The most vocal opponents of immigration reform say it's not just the fear of losing jobs to foreign workers that fuels their cause, but also a genuine concern for the welfare of immigrants who are likely to be exploited by employers who want cheap labor to pad their bottom line. It's a concern that pro-immigration advocates say they share -- and that a new controversy over foreign student labor at McDonald's has pushed into the spotlight.

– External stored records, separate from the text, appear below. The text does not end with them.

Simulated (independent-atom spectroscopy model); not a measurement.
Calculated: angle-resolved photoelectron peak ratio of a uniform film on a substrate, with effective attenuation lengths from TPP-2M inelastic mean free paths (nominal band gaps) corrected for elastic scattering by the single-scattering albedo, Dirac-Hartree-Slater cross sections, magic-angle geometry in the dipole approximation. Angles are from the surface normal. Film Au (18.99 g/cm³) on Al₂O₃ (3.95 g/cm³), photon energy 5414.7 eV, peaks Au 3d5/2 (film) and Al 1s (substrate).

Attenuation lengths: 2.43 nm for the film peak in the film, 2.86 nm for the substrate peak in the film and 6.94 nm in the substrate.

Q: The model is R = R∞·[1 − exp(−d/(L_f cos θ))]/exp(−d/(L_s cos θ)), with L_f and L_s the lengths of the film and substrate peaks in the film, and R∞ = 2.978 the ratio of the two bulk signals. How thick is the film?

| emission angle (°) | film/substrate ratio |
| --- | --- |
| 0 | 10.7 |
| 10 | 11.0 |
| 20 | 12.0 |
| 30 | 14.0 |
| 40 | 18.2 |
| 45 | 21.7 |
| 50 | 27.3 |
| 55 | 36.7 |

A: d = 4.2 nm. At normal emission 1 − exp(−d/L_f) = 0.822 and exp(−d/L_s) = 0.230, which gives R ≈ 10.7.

McDonald's is under fire for allegedly exploiting foreign students whom the company brought to the United States on three-month J-1 visas, which are intended to foster cross-cultural exchanges for international youth to experience life in this country. The Wall Street Journal reports that 15 foreign students brought over on the program filed complaints with the State and Labor departments that alleged various worker abuses:
Some said they were given so few hours that they hardly earned any money after their boss and landlord deducted rent from their paychecks. Others said they were forced to work shifts as long as 25 hours straight without being paid for overtime. … The students allege that they were paid less than the minimum wage, lived in substandard housing, and were threatened with termination or deportation after they voiced concerns.
The Nation's Josh Eidelson has more about the strike staged by the foreign students to highlight their complaints:
Immigration reform's opponents believe such cases are proof that employers just want more workers they can force to labor under substandard conditions. In addition to the controversy at McDonald's, foreign student workers under the same J-1 program recently protested a Hershey's plant for exploitation. The issue is a deep concern for labor unions who support immigration as well. In the past, AFL-CIO head Richard Trumka told ABC News, explaining why the issue led the union to oppose the 2007 immigration deal, such programs led foreign workers to get "cheated out of wages, they weren't given what was rightfully due to them. They were forced to work under unsafe conditions. They were forced to accept substandard wages. They couldn't say anything, because if they did, [the employer] would jerk their permit and deport them."
That said, many immigration advocates argue that temporary-worker programs can still be successful -- but only if they're subject to adequate government oversight and regulation. The AFL-CIO now says that it's open, in theory, to a guest-worker program, and that it's trying to compromise with the Chamber of Commerce on the issue. But the program would have to be designed in a way that would "protect the wages and working conditions of lesser-skilled workers -- foreign or domestic."